I’m Proud of You, Mom
It never occurred to me during those long ago summer days when I wore my blond hair tightly braided so I could play baseball more efficiently that my soul was braided just as tightly.
I like to think that every child starts out that way, but as he or she grows their compassion and their humanity grow along with them. I forgot about my teenage years. The older me fingers my blond again – natural after years of being mousy brown but now mixed with gray –hair and it reminds me when I was eleven playing baseball in the vacant lot beside the Zawoysky house on Goodell Street. (It’s now filled with a house, sigh!!) All of the neighborhood kids played baseball in that lot and it didn’t matter what color your hair or skin was as long as you were a good player at least most of the time.

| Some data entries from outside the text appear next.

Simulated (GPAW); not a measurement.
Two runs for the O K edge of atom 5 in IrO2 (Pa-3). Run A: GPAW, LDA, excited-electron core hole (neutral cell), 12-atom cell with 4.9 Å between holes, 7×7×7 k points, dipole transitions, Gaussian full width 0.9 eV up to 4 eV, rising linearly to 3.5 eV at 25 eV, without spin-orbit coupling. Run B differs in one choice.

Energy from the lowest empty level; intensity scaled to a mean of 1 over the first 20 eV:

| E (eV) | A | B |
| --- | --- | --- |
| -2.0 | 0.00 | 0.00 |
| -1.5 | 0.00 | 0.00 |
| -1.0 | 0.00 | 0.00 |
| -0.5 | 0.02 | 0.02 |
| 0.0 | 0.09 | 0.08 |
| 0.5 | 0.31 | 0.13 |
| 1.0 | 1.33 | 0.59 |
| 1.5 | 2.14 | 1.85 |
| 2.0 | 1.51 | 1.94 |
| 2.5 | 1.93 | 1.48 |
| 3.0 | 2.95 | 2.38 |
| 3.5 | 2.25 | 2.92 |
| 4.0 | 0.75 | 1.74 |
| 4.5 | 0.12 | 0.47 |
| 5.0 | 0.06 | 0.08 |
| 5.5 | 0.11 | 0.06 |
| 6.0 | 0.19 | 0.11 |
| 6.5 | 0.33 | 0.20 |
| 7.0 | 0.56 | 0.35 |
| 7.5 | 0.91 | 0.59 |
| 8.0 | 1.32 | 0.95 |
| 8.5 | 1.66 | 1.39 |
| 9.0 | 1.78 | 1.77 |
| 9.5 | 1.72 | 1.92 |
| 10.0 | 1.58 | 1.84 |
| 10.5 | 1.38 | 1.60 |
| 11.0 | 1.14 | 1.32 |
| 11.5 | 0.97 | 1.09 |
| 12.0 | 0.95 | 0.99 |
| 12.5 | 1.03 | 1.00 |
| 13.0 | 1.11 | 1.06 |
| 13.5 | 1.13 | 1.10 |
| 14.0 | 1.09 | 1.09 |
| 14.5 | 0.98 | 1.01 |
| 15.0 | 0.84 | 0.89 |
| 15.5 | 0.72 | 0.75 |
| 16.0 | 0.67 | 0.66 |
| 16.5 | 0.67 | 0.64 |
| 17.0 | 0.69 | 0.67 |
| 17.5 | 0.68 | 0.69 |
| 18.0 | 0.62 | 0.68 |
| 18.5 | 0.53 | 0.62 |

I imagined that those long summer afternoons of playing ball and trading insults and baseball cards and drinking Koolaide would last forever. Growing up loomed like a thunderstorm over the horizon but as long as the thunder remained distant, I was content.I braided my hair as tightly as I could to preserve the status quo.
Two years later we didn’t play ball at the vacant lot any longer. We went to dances at school and were in involved in young people’s activities at church. We were immersed in the process of growing up. Bouffant hairdos were in and I teased my hair along with the rest of the girls and sprayed its free flying masses with hairspray, but my soul was still braided.
Two years later, my Mom decided to finish the one year of high school she had left so that she could receive her diploma. Instead of discretely going at night, she decided to attend day classes. I was mortified. Passing her in the hall, I pretended I didn’t know her. When the few teachers that had taught both her and my father before inheriting their children said something about her courage, I tossed my long hair and tuned them out. My Mom graduated, but she didn’t attend commencement so I thought her achievement was over and I could go on being a teenager with a selective memory.
Forty years later and twenty years after her death, I am far beyond being a teenager and my hair is more gray than blond until I decide to consult Lady Clairol.
But my soul is gradually becoming unbraided. I am proud of you, mom!!